DeepSeek-V4 Mini (300M) — randomly-initialized architecture replica

This repository contains a randomly-initialized, small-scale faithful replica of the DeepSeek-V4 architecture (paper: DeepSeek-V4: Towards Highly Efficient Million-Token Context Intelligence).

It is not a trained model. It exists to serve as:

a faithful reference implementation of every V4 component, at a size that fits on a single consumer GPU,
a starting point for hyperparameter-search and ablation experiments,
a target for weight transfer / slicing from the full-scale V4-Pro / V4-Flash checkpoints in subsequent work.

Architecture components implemented

Component	Status	Notes
mHC (Manifold-Constrained Hyper-Connections)	✅	Sinkhorn-Knopp projection of B onto Birkhoff polytope (20 iters); sigmoid-bounded A,C; dynamic+static parameterization. n_hc=4.
Hybrid attention (CSA / HCA / sliding-window)	✅	Per-layer dispatch via `compress_ratios`. Default 12-layer pattern: `[0,0, 4,32, 4,32, 4,32, 4,32, 4,0]`.
Lightning Indexer	✅	Low-rank queries from shared cQ; ReLU(q·K) head sum; top-k block selection.
Shared-KV MQA + Grouped Output Projection	✅	`wo_a` per-group intermediate, `wo_b` final.
Partial RoPE + output `-i` rotation trick	✅	Last `qk_rope_head_dim` dims rotated; output rotated with negated sin to carry relative position.
Attention sink	✅	Per-head learnable logit added to softmax denominator.
DeepseekMoE with sqrt(softplus) routing	✅	Aux-loss-free top-k via gate bias; norm_topk_prob; routed_scaling_factor.
Hash-routed MoE (first `num_hash_layers` layers)	✅	Token-id → expert table (`tid2eid`).
Clamped SwiGLU	✅	linear ∈ [-limit, limit], gate ≤ limit; limit=10.
MTP module	✅	One V3-style next-token-prediction step with its own attention+MoE+head mHC.
YaRN RoPE scaling to 1M	✅ (config)	factor=16, original=65536.

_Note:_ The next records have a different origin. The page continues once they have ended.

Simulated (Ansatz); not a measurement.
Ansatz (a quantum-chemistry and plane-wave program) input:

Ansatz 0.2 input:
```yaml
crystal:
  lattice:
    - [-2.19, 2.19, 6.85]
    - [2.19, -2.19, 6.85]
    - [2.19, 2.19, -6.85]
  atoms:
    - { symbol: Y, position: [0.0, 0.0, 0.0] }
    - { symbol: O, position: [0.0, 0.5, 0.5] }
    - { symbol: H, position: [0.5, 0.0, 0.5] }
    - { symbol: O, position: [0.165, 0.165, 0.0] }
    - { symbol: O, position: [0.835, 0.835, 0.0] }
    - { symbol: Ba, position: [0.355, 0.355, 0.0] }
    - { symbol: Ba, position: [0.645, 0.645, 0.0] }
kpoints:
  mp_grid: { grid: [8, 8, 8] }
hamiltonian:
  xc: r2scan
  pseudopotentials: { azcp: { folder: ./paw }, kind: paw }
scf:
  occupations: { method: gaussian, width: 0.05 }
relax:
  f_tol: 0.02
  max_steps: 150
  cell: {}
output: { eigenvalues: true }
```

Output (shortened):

Quick start (Colab-validated)

The modeling code lives alongside the weights in this same repo (under code/deepseek_v4/). Download the snapshot, register it with HF auto classes, then load via the standard AutoModelForCausalLM API. No trust_remote_code is required.

The tokenizer ships with a baked-in ChatML-style chat_template, so apply_chat_template works out of the box.

# 1) install + auth
# !pip install -q "transformers>=4.50" huggingface_hub safetensors
from huggingface_hub import login, snapshot_download
login()  # private repo

# 2) download repo (weights + tokenizer + modeling package)
local = snapshot_download(repo_id="kshitijthakkar/deepseek-v4-mini-300M-init")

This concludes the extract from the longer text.